How to Hire a Good General Contractor

Wednesday, June 19, 2013

It is very important to choose a good contractor when embarking home-improvement projects. A good contractor helps make the process smooth, while an inadequate one can involve unnecessary financial and emotional hardships. Here are some tips to help you find the good contractor you deserve:

1. Get recommendations and references.
Do research on the contractors in your area and listen to the advice of family, friends, and other people in your community who have hired a contractor for similar projects.

2. Get more than one estimate.
Call at least 3 different contractors and insist that they each visit your home to evaluate what needs to be done. These evaluations will allow you to make meaningful comparisons.

3. Be conscious of contractor complaint records.
Check your state or local consumer protection agency or Better Bureau for this important information.

4. Make sure the contractor meets licensing and registration requirements.
It is important that contractors meet the expectations defined by these requirements. Your state or local consumer protection agency can help you find out what these are.

5. Ask suppliers if the contractor makes timely payments.
This will help you determine if the contractor is reliable.

6. Contact your local building inspection department to check for permit and inspection requirements.
If the contractor asks you to get the permit, it could mean that their firm is not licensed.

7. Make sure that your contractor has insurance.
It is important that a contractor has personal liability, property damage and workers’ compensation insurance for workers and subcontractors. It is also a good idea to contact your own insurance company to find out if you have coverage for any possible damage or any injury that could occur.

8. Insist that the contractor give you a written contract.
The contract should include all terms and conditions of what work will be done, what materials will be used, names of any subcontractors, and the total price of the job. If your contractor allows scheduled payments, this should be included in the contract as well.

9. Review and know your payment options.
Compare the pros and cons of your own loan versus contractor financing and choose the option that fits your needs best.

10. Make sure that the work is completed as stated by the written contract before you make a final payment or sign a final release.
If subcontractors were hired, you need to make sure that they were paid prior to your final payment and/or final release. If not, you could face serious problems. Some state laws allow unpaid subcontractors and suppliers to place a lien of your home for the bills that the contractor failed to pay.

11. If possible, pay by credit card.
If you use a credit card, you have the option of withholding payment to the credit card company until any problems are corrected.

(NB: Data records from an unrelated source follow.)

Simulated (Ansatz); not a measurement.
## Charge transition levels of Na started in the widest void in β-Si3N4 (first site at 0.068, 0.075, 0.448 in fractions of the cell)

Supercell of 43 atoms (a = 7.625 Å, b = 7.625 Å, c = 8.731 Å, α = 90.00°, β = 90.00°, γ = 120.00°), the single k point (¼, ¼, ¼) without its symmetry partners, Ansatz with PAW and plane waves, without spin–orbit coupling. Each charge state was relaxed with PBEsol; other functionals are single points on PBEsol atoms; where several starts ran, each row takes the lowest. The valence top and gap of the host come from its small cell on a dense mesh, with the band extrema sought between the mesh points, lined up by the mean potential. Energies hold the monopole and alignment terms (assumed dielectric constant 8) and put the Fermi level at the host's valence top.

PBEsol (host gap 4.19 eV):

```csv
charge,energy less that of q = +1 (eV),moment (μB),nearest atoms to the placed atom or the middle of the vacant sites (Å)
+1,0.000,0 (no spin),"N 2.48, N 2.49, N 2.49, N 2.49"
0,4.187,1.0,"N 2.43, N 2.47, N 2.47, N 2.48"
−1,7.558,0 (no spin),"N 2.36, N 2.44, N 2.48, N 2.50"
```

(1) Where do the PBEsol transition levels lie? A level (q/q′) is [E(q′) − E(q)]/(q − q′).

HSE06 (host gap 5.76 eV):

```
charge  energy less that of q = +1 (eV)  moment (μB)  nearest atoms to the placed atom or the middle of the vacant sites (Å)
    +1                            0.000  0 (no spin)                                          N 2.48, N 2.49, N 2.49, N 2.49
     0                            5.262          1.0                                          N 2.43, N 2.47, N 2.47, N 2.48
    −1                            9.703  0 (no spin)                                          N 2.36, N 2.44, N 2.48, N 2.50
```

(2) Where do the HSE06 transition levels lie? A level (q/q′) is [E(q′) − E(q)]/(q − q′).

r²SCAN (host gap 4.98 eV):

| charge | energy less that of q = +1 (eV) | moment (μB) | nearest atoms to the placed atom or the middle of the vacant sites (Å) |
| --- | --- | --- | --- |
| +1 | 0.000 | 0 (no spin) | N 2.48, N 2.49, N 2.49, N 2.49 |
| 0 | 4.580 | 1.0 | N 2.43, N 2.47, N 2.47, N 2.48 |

There are many good contractors that fit all the guidelines listed above; however, there are also contractors to avoid. To stay clear of this mediocre group it is important that you be cautious if the contractor:
• Calls the job a “demonstration.”
• Offers you a reduced rate for finding other customers.
• Quotes a price that is extremely different from other estimates you received.
• Pressures you to make hasty decisions.

We hope that these tips help!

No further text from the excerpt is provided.